The authors compare the intolerant moral absolutism found among university students to that of "religious and political conservatives" and note:

"Rather than supporting traditional norms, these students emerge from university with a moral profile characterized by high concern for others and weak commitment to traditional social order. One interpretation of these results is that some university students—particularly those majoring in HASS [humanities, arts, and social sciences] or who continue on to graduate education—come to believe that the morals of society must change to remedy historical (and current) injustices (i.e., moral progressivism), but that the moral principles they have learned through their studies represent the real moral truth (moral absolutism)."

In case nobody picked up on the overtones of religious fanaticism, the authors add, "This lends prima facie support to recent claims that the moral relativism of years past is transforming into a form of liberal moral puritanism."

The perception that too many universities have become de facto ideological monasteries isn't unique to Brocic and Miles. 

"There is an extremely intense, fundamental social justice religion that's taking over, not all students, but a very strong [space] of it, at all our colleges and universities," social psychologist Jonathan Haidt observed in 2016.

That absolutism and intolerance isn't unique to higher education or one political faction; liberals have long accused conservatives of leavening their politics with too much theology. Now the phenomenon has spread across the political spectrum.

"American faith, it turns out, is as fervent as ever; it's just that what was once religious belief has now been channeled into political belief," Shadi Hamid of the Brookings Institution argued earlier this year in The Atlantic. "Political debates over what America is supposed to mean have taken on the character of theological disputations. This is what religion without religion looks like."

But universities are supposed to be centers for exploring ideas and expanding knowledge, not for establishing the one, true faith. When their denizens become convinced they've found "the real moral truth," as Brocic and Miles put it, that leaves little room for their original missions, or for dissenters.

"66% of students report some level of acceptance for speaker shout-downs (up 4 percentage points from FIRE's 2020 report) and 23% consider it acceptable for people to use violence to stop certain speech (up 5 percentage points)," The Foundation for Individual Rights in Education reported last week of poll results from its 2021 College Free Speech rankings. 

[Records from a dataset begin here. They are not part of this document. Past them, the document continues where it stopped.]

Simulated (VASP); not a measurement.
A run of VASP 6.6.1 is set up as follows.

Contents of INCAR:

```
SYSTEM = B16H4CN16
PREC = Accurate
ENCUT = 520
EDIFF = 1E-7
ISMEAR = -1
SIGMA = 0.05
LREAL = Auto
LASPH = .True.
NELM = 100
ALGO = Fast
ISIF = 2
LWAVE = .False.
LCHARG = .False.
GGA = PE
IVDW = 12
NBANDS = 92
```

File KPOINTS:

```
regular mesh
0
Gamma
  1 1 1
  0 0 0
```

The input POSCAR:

"The research is clear, and our experience working with these schools confirms it: Much of the campus climate for expression is determined by the administration," commented Sean Stevens, FIRE's senior research fellow for polling and analytics.

Brocic and Miles agree in part, that "Increasing political homogeneity among faculty and/or administrators could create a sense of moral consensus that leaves shared liberal beliefs unchallenged or might even make them seem naturally true." But they add that "growth in moral certainty might also be explained by socialization into the official culture of dominant institutions. According to scholarship in this area, universities are the primary institution for mobility into the professional classes. Consequently, their latent function is to socialize students into dominant status culture by teaching proper etiquette, aesthetic tastes, and moral evaluations that serve to legitimize their advantaged class position." That is, students may mouth "acceptable" opinions and scorn "unacceptable" ideas because they think that's the way to gain access to good jobs and high social status. That access doesn't come cheap, either.

"Over the 30 years between 1990-91 and 2020-21, average published tuition and fees increased from $1,810 to $3,770 at public two-year, from 3,800 to $10,560 at public four-year, and from $18,560 to $37,650 at private nonprofit four-year institutions after adjusting for inflation," according to the College Board.

That paying high prices to learn left-wing liturgy (and when to shame unbelievers) may be less necessary than advertised is demonstrated by the growing ranks of employers dropping requirements for college degrees for new hires. "Penguin Random House human resources director Neil Morrison said that growing evidence shows there is no simple correlation between having a degree and future professional success," The Guardian reported when the publishing giant changed its criteria for employment in 2016.

Tech companies, in particular, note a mismatch between what colleges offer and what skills they require of their employees. Google even launched a Career Certificates program intended as a substitute for traditional higher education.

"College degrees are out of reach for many Americans, and you shouldn't need a college diploma to have economic security," the company noted when it announced the program last year. The certificates are recognized by over 150 employers, including such high-profile companies as T-Mobile and Bayer.

These certificate programs aren't for everybody, but they're a viable alternative path to gainful employment and success in life. We'll need more such alternatives at a time when universities are charging high prices for an "education" in intolerance.